The discussion revolves around calculating the moment of inertia of a beam with additional masses attached. Participants explore the concepts of center of mass and moment of inertia, particularly in the context of a homework problem involving a beam of mass and length with added weights.
Participants do not reach a consensus on the calculation of the center of mass, with one participant asserting a calculation that is later challenged by another. The discussion remains unresolved regarding the correct approach to finding the moment of inertia.
Participants express uncertainty about the relevant equations and concepts, particularly in relation to the center of mass and moment of inertia. There are indications of missing assumptions and unresolved mathematical steps in the calculations presented.
cmcd said:Thanks SteamKing for the reply.

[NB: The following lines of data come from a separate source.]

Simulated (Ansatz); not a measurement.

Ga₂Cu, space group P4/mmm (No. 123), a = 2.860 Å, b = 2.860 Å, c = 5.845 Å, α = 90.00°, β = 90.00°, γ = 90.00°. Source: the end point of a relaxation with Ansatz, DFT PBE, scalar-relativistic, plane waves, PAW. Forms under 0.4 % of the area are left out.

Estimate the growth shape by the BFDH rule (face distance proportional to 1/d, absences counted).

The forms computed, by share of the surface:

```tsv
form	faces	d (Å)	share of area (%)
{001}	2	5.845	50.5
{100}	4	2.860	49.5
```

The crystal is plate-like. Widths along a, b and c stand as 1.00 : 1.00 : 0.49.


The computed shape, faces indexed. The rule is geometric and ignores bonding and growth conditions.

I'm revising for exams in two weeks or so and I can't remember doing any questions like this, although we did some theory on centres of gravity and inertia. They were really proofs though. No I don't understand how to get the centre of mass. Although I could give it a go;
Is it 1/8* L from the centre of the beam to the end of the beam with the additional mass?
→ m * g * (1/2) * y = m * g * (3/2) * x
where x is the distance of the centre of gravity from the centre of the beam and y is the distance of the centre of gravity from end of the beam with the additional mass.
→ y = 3x; y + x = L * (1/2);
→ L * (1/2) - x = 3x
→ x = L * (1/8)